Looking at the 2008 USBC Ball Motion Study, we can conclude that the cover accounts for ~70% of the reaction whereas the core accounts for ~25%.
If you study the graphs in the study carefully, I interpret that when the surface finish is at 2000 grit or above, the Ra, or microscopic height of the peaks, are less of a differentiating factor between balls. There is always new cover technology coming out which could change this (e.g., “Chemical Friction”), but my interpretation is based on the latest data available. On-lane friction is part of the cover to lane interaction but this would also not be a differentiating factor between 2 balls thrown on the same board on the same lane, since it is being dictated by the lane itself. Think of it as a constant factor if you are comparing 2 pieces of equipment.
So the next biggest factor is going to be the core itself. We have become familiar with core specifications known as Rg or Radius of gyration and differential which is the difference between the largest radius and smallest radius of gyration. Some liken differential to the torque of an engine.
We’ve talked a little bit about this in various articles, but here are some simple keys to start:
- Low RG means the ball wants to get into a roll quickly. (Picture a figure skater with arms tucked spinning very fast)
- High RG means the ball will take some time to get into a roll. (Picture a figure skater with arms out, spinning slower than the arms tucked)
- Low differential means that the ball will have little flare as there is little difference between the largest and smallest radius.
- High differential means that the ball will have high flare as there is a large difference between the largest and smallest radius.
Don’t be scared, keep reading. I will simply this as we get to the end!
What exactly does that mean?
Remember the ball goes through 3 phases as it goes down lane, skid, hook, roll. The ball will skid for as long as it is not encountering enough friction to grab the lane. This is why the predominant affect on a ball’s motions is it’s own friction characteristics (Ra, Rs), the lane’s friction characteristics (on-lane friction) and oil absorption. Then we can talk about the core affect. The study showed that “performance” decreased with higher RG and lower differential.

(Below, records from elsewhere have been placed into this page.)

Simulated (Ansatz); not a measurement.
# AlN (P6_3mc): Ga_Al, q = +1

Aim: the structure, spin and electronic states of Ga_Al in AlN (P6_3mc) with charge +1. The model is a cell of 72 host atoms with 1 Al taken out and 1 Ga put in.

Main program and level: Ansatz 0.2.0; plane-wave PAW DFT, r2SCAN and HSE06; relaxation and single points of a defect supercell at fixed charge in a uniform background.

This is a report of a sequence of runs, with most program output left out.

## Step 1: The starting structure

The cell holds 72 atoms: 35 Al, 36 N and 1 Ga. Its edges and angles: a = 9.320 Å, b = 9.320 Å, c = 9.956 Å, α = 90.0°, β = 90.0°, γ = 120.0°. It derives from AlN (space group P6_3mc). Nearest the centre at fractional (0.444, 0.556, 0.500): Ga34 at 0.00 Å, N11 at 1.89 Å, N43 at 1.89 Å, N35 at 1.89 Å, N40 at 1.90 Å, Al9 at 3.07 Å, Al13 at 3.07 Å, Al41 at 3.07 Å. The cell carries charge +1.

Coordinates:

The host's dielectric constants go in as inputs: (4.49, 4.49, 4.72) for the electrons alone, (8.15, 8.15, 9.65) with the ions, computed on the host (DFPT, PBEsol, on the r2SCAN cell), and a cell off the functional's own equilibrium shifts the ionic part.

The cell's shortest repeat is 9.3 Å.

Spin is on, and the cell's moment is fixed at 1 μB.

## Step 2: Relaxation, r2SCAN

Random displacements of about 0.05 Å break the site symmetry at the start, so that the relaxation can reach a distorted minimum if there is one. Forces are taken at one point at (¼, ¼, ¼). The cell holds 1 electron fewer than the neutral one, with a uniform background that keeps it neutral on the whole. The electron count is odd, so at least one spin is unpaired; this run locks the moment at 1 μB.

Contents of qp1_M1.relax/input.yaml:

As of July 1st, 2010, the USBC has set the lower RG limit for a core at 2.46. The upper limit remains 2.80. There are balls already on the market with a lower RG than this, but they will remain legal for competition. So the closer the ball is to the 2.46 limit, the earlier the core will want to get into a roll. The closer the ball is to the 2.80 upper limit, the later the core will want to get into a roll. The differential has no lower limit, but the upper limit is set to .60.
The RG had a bigger impact than the differential. The way I look at it is the RG will determine the core’s strength, or it’s want to impart motion on the ball’s overall motion. The higher differential will tend to create a smoother hook, but in theory a bigger hook. That’s because each time the ball flares, a fresh part of the ball is touching the lane creating a new oil ring. That allows the oil to be better absorbed into the ball. So the differential is helping to increase surface friction to some extent.
Comparing this to our Strong vs Weak ball article, here is a brief tip.
General core specs:
Strong cores will tend to be between 2.46 and 2.53
Medium cores will tend to be between 2.53 and 2.60
Weak cores will tend to be between 2.60 and 2.80
High will tend to be .050 and .060 (stronger hook, smoother reaction)
Medium will tend to be between .040 and .050 (medium hook, potentially more angular reaction)
Lower will tend to be under .040 (depends on RG so could range from smooth reaction to more angular reaction)
It takes a little bit of time and experience to understand the impact of the core on overall ball motion. The easiest way is to compare two balls with the same cover and finish but different core. The Storm Furious and Reign of Fire could be set up for such a test. I will try to publish this informal study as soon as possible.